The United States pledged at the COP27 climate meeting in Egypt on November 17 to sell and manufacture solely zero-emission medium- and heavy-duty vehicles by 2040, such as school buses and tractor trailers.
According to the non-binding memorandum of understanding (MOU), 100% of new vehicles—including buses, lorries, and commercial delivery vehicles—must be zero-emission by 2040, with a target of 30% by 2030. To achieve their objectives for clean energy, countries must cooperate across borders and oceans, according to Jennifer Granholm, the U.S. Energy Secretary.
New commercial electric vehicle tax credits worth up to $7,500 for light- and medium-duty trucks and up to $40,000 for heavy-duty vehicles are part of the $430 billion climate, tax, and drug policy bill that was passed in August.
It will promote technical innovation, slash car costs, and reduce transportation emissions, according to Granholm. Earlier this month, a group of 16 senators led by Senator Martin Heinrich encouraged President Joe Biden to sign the pact, pointing out that although medium and heavy trucks make up 10% of all vehicles, they are responsible for 28% of all on-road greenhouse gas emissions.
In order to achieve the overall carbon emission standards, commercial transport vehicle decarbonization is essential according to Heinrich’s statement. The United States is signalling that they are committed to fulfilling their responsibilities on climate change and protecting the future of their children by agreeing to this aim alongside many other countries.
The memo does not obligate U.S. federal entities to set new emission regulations, targets, or requirements, according to legislators. More nations are anticipated to join the document, which has already been backed by more than 60 local and state governments, manufacturers, financial institutions, and other parties, including 16 countries.
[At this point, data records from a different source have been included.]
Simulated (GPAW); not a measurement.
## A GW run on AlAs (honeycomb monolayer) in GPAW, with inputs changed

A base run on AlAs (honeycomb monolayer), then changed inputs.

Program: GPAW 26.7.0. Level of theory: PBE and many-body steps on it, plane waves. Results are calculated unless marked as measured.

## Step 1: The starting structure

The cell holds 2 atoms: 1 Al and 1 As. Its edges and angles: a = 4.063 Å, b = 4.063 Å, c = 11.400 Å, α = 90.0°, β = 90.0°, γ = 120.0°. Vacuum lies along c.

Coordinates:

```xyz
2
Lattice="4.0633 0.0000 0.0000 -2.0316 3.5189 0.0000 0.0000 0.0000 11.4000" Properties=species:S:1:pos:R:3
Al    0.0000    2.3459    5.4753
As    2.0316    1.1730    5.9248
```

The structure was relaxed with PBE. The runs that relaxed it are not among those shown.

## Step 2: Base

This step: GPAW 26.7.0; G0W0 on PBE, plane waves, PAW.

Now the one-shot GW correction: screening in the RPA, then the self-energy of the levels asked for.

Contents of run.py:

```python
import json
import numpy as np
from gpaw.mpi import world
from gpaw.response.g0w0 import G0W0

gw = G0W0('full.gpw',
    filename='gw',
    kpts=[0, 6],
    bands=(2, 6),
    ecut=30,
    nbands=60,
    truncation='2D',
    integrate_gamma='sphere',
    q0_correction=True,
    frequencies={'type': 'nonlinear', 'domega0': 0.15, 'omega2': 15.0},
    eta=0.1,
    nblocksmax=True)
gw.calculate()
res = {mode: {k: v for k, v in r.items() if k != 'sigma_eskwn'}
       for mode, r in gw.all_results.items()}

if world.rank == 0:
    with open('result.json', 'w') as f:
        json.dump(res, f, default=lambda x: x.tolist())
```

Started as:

The U.S. Environmental Protection Agency intends to issue stricter greenhouse gas emissions regulations for heavy-duty trucks and other vehicles until at least the 2030 model year by the end of 2023, as per a report from Reuters from earlier this month.
For 17 of the 33 subcategories of vocational and tractor automobiles, including school buses, commercial delivery trucks, transit buses, and short-haul tractors, the EPA had proposed stricter criteria in March.